Oh Mamma Mia, It's "Mamma Mia!"

Meryl Streep, Christine Baranski, Julie Walters and frieds in the ABBA musical "Mamma Mia!"
Universal Pictures
The ABBA song "SOS," from the just-opened movie "Mamma Mia!," turns out to be appropriate, as our critic David Edelstein is in distress …

Like many people - billions, it seems - I've always had a soft spot for the songs of the Swedish group ABBA, even though they're sort of like Supremes numbers if the composer and lyricist were lobotomized and the singers learned English phonetically.

They're hits because it takes too much effort to get them out of your head!

No, that's unfair. At their best, in "Take a Chance on Me" and "Dancing Queen," they're ecstatically mindless - transcendental pop.

But hearing ABBA onscreen in a film directed by someone who doesn't know how to direct a film, sung by non-singers and danced by non-dancers, and featuring Meryl Streep trying to look as if she's just having the best time, is like being trapped in a sensory deprivation tank … except the radio is blasting and you can't-make-it-stop.

The movie is set in what travel guides call a "sun-drenched" Greek island, where Streep is a single mom with a golden halo and does so much fake laughing she must have had hits of nitrous oxide between takes.

Golden girl Amanda Seyfried plays her 20-year-old daughter, who's about to get married and wants to know which of the three men her mom had sex with the summer before she was born is her dad. They are Colin Firth, Stellan Skarsgaard and Pierce Brosnan, whose voice in song is the closest a human has come to a water buffalo.

None of those ABBA hits have anything to do with the plot: They're generic, shoehorned in, and when the characters sing they don't reveal more of themselves. They become more simple-minded.

Which shouldn't matter, right? It didn't on stage, where you could surrender to the singing and dancing (except the dancing here is jaw-droppingly lame; it's all skipping along cliff paths waving arms).

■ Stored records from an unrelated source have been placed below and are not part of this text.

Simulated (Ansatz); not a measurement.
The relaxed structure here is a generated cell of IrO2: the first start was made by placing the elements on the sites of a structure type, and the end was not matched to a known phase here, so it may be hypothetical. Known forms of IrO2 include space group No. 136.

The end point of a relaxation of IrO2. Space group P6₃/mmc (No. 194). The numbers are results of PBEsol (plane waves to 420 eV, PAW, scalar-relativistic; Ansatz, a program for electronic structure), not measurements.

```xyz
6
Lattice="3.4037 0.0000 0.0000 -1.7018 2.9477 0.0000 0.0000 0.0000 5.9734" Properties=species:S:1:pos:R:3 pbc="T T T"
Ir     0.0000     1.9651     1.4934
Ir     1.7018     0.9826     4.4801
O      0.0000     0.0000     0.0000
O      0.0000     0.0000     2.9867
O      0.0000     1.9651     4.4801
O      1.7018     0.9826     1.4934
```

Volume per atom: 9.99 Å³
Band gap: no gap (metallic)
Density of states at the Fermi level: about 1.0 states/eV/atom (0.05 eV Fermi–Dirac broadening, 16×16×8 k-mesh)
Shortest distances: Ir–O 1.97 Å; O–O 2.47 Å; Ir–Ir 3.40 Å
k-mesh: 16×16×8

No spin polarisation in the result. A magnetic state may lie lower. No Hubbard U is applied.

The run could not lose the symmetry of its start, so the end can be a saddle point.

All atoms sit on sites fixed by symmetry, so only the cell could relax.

Amanda Seyfried is a radiant object and can sing. And Streep gives herself to the songs. I saw her do stage musicals in her twenties; she has a good voice and knows how to put it over.

But numbers as terrible as "The Winner Takes It All" require a certain lack of wit that this great actress, try as she might, can't muster.

See "Mamma Mia!" if you're prepared to work very hard to achieve a state of anti-enlightenment.